Last week I joined longtime friends Michael Yockel and Jennifer Bishop—absent from our usual quartet was frequent-flier Alan Hirsch, out in Los Angeles to visit his daughter’s family—for a three-hour coffee gab, an appointment we make every 10 weeks or so. It’s a lot of fun—no phones, the implicit rule of no politics—and, owning up to a contradiction from the last paragraph, there is a wave of nostalgia about the days long ago when gatherings of friends was a daily occurrence, we worked together, and not a rendezvous planned two months in advance.

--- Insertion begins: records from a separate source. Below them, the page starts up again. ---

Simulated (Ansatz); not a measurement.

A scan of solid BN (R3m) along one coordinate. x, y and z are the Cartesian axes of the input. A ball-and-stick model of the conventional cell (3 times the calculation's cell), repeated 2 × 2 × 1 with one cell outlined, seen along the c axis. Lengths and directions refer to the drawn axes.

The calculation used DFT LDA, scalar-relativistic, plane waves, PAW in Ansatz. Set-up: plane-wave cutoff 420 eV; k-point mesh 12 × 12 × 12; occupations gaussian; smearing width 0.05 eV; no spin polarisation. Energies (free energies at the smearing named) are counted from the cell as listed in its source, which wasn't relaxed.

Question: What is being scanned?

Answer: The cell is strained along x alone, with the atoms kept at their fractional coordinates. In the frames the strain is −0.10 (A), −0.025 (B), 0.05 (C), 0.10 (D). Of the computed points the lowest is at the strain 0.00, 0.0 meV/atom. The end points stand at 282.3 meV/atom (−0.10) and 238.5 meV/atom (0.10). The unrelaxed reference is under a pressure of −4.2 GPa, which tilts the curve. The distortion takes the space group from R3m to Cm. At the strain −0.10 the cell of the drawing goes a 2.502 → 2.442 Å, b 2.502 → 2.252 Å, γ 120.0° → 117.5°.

About two hours into the banter, I mentioned to the Yoke and Jennifer that in the past month two former NYPress contributors emailed and outlined a prospective documentary about the paper, commandeered by a man they both like and respect. It’s flattering to be considered for such a venture, but I told the fellows that although I’d be glad to reminisce about that era, my suspicion was that the completed film might reach an audience of 200. One, documentaries are produced today like bushels of Long Island corn in August; they come and go and that’s that. Two, I’m not sure why anyone—aside from those with intimate knowledge of the paper, or fans—would watch close-ups of now-older men digging through the past. Michael, at 70, is a good-looking guy (always was), but I’ve lost any visual appeal that I might’ve once had, and suspect that’s the same for other prospective participants.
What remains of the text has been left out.